Will the F4V output preserve GIMP layers and editability?

No. Video formats are flattened pixel streams — there's no concept of layers, paths, or selections in F4V (or any video format). All visible layers in the XCF are composited into a single frame at upload time, exactly as GIMP's "Export As → Flatten Image" would. To preserve editability, keep the original.xcf as your source-of-truth and treat the F4V as a one-way render. If you need an intermediate raster you can re-import elsewhere, export XCF to PNG first.

What resolution should I pick for F4V output?

F4V was designed for the streaming-era H.264 capability of Flash Player 9.3+ — 1080p (1920×1080) is a safe upper bound for legacy compatibility, since older Flash hardware decoders capped around H.264 Level 4.0/4.1 (1080p30 / 50 Mbps). For digital signage 1080p or 720p is typical; for legacy SD-era courseware 480p (854×480) or 360p (640×360) keeps file sizes small and matches the era. If you genuinely need 4K, F4V will technically encode it (the H.264 spec allows higher levels), but few legacy F4V players were built to handle it — MP4 is a better target.

Why is the output F4V so much larger than my XCF file?

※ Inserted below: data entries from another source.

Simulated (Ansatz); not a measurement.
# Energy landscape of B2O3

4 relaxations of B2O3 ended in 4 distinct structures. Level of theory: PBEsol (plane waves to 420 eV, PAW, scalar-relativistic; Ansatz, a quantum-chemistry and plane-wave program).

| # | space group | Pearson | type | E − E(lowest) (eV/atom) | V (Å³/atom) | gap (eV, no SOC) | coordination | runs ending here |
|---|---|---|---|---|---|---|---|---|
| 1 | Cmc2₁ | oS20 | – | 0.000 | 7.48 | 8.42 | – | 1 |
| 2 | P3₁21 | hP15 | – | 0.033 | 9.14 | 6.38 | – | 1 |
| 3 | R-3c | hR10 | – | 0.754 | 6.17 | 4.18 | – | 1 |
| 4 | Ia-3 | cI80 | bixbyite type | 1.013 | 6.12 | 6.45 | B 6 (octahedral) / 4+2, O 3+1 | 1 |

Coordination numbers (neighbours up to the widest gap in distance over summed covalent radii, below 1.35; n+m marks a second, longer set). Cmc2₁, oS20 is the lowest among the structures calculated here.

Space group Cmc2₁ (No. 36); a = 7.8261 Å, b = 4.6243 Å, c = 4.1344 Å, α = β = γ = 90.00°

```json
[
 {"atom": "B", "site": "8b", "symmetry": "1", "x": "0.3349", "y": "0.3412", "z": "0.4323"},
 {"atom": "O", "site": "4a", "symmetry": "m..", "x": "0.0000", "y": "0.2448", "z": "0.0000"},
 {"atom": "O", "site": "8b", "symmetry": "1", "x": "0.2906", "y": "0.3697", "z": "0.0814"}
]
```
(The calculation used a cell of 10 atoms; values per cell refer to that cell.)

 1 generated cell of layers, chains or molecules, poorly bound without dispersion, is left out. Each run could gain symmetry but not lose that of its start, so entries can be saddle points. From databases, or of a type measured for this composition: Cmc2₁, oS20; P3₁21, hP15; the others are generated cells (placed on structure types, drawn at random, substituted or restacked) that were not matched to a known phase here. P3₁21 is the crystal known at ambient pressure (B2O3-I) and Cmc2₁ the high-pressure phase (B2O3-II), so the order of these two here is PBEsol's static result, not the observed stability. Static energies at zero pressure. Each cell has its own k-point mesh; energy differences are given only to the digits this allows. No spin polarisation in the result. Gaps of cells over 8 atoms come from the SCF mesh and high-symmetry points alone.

Because they measure different things. An XCF stores one editable image (e.g., 5 MB for a layered 1920×1080 project). An F4V stores N seconds of video at 30 frames per second — even with H.264 compressing redundant frames aggressively, a 10-second 1080p output at "Very High" quality typically lands around 10-30 MB. To shrink the output: lower the Image Duration (fewer total frames), drop the resolution, switch to "Specific file size" mode and target an MB cap, or pick a lower Quality Preset.

Can I batch convert a folder of XCFs into a single slideshow F4V?

Yes. Under Merge strategy, pick "Merge images" instead of "Video per image". All uploaded XCFs are flattened in upload order, each shown for the Image Duration you set, then concatenated into a single F4V. This is the fastest way to turn a folder of GIMP-designed posters into a kiosk loop. If you instead want one F4V per XCF (for individual ingest into a media server), keep the default "Video per image".

Does F4V output include audio?

By default the F4V contains only the silent H.264 video stream rendered from your flattened XCF — there's no audio source in an image file. F4V supports AAC and MP3 audio, but XConvert's image-to-video flow doesn't accept a separate audio upload on this page. If you need a soundtrack, render the silent F4V here, then add audio in a video editor (Adobe Premiere, Shotcut, DaVinci Resolve) or merge tracks with a tool like ffmpeg.

How is F4V different from FLV — they're both Flash, right?

Both originated with Adobe Flash, but they're structurally unrelated containers. FLV (2002) is Adobe's original proprietary container, typically carrying Sorenson Spark or VP6 video and MP3 or Nellymoser audio. F4V (2007) was built on the ISO base media file format (the same foundation as MP4) and carries H.264 video with AAC or MP3 audio — which is why F4V looks like a modern container despite the Flash branding. For higher-quality streaming around 2008-2015, F4V was the preferred choice over FLV. Both are now legacy formats since the Flash plugin retired on December 31, 2020.